So, for me, the word "manly" has a basically positive ring, but I don't arrange my life to be sure I measure up to someone else's assessment based on that word. That form of risk-avoidance just wouldn't be manly.
PS: Are manly men supposed to smell like carnations? My Norwegian uncle Martin Jensen, who was a sea captain on the Wilhelmsen line for much of his life, used Roger & Gallet carnation-scented soap, at least at home. That scent brings back fond memories of him and his second-floor apartment in the house where my father grew up, on Godalsvei in Oslo, where I spent my very first years of life, and where I always want to return. Uncle Martin has been gone many years, but I wouldn't be surprised if a tiny hint of that scent were still there. [Relevant update: My favorite birthday present this year was a box of three huge bars of this very soap.]
With womanly and manly courage, the Christian Peacemaker Teams are refusing to leave Iraq precipitously after their bittersweet reunion with three of their four kidnapped coworkers. They do, however, promise to discern their longer-term future in Iraq based on what I'd consider good criteria, taking particular account of recommendations of Iraqis.
One criterion they do not use is the costs incurred in the hostages' rescue. As Jenny Kleeman pointed out in her Guardian article, "How grateful was Norman Kember supposed to be?": "After all, he might argue, he would never have been in the country to be taken hostage had Britain not deployed troops there in the first place."
The Ekklesia Web site has a good summary and roundup of resources concerning the Christian Peacemaker Teams and the second-guessing that they're enduring from critics, at least some of whom seem to have more venom than courage.

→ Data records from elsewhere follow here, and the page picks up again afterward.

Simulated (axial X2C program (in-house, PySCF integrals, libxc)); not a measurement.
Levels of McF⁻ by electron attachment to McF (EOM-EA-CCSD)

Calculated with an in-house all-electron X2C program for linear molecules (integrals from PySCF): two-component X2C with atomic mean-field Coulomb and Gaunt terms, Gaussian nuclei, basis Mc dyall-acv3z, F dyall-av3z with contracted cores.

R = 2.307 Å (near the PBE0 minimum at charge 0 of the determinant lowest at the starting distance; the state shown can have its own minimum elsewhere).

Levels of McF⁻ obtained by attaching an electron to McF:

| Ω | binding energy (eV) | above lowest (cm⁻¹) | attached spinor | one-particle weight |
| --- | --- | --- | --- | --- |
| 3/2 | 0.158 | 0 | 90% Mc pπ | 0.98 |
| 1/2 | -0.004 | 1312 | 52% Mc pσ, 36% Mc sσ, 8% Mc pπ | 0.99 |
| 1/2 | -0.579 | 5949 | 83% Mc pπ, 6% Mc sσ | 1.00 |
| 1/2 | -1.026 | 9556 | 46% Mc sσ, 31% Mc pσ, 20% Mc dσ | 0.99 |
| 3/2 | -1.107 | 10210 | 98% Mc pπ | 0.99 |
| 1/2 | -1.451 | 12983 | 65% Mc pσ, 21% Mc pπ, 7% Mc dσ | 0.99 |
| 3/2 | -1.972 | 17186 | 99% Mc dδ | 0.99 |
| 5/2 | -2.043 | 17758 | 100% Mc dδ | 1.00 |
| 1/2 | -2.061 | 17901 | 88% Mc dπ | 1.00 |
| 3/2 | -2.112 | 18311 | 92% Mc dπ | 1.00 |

In the meantime, humans continue to be sacrificed on the altars of brutality. Last Saturday, two of the first headlines I glimpsed on my Yahoo home page were "Nigeria said it would hand deposed Liberian dictator Charles G. Taylor over to the Liberian government for trial" and "Bound, Blindfolded and Dead: The Face of Atrocity in Baghdad." Yes, some people continue to argue, after millenia of these cycles of violence, that the only effective response is yet more violence.
Some of these arguments are serious and modest and regretful, tempered with sophisticated understandings of the contradictions involved. (And then there is our administration and its trail of collaterally-damaged corpses and traumatized soldiers.) The Prince of Peace, tortured and put to death by people trapped in the myth of violent solutions, and then raised by God to lead us out of death-worship, does not sigh and nod his head in weary resignation, watching passively as so many of us refuse to give up those violent shortcuts. Jesus replaces history's cycles of revolutionaries and reformers, escapists and cynics, with his own steadfast loving leadership, to which we respond with courage, commitment, gratitude; with doubt, uncertainty, mistakes; with conversion, and community.
The first image that greeted my waking eyes this morning was that of newly-freed hostage Jill Carroll and her gracious demeanor in that first intense hour of being the world's media focus. President Bush spoke for many when he said, "I'm really grateful she was released and thank those who worked hard for her release, and we're glad she's alive." In turn, I'm grateful for everyone working for the release of those being held by the coalition, and everyone working for the universal and evenhanded provision of what we Americans used to take nearly for granted: due process.
On giving, receiving, and fundraising. I just want to encourage Friends to re-read and comment on the item from Eden Grace that I posted on the day before yesterday. I appreciated Robin M.'s thoughts from a professional fundraiser's point of view, and Eden's explanation of what kind of fundraising was referred to in the original document from Uganda.
One of the most thoughtful, generous, and spiritually centered philanthropists I've ever known died a week ago today. One of Miles Edwards's obituaries is here on the George Fox University Web site. An interview that he gave an Oregonian reporter as he lay dying is here.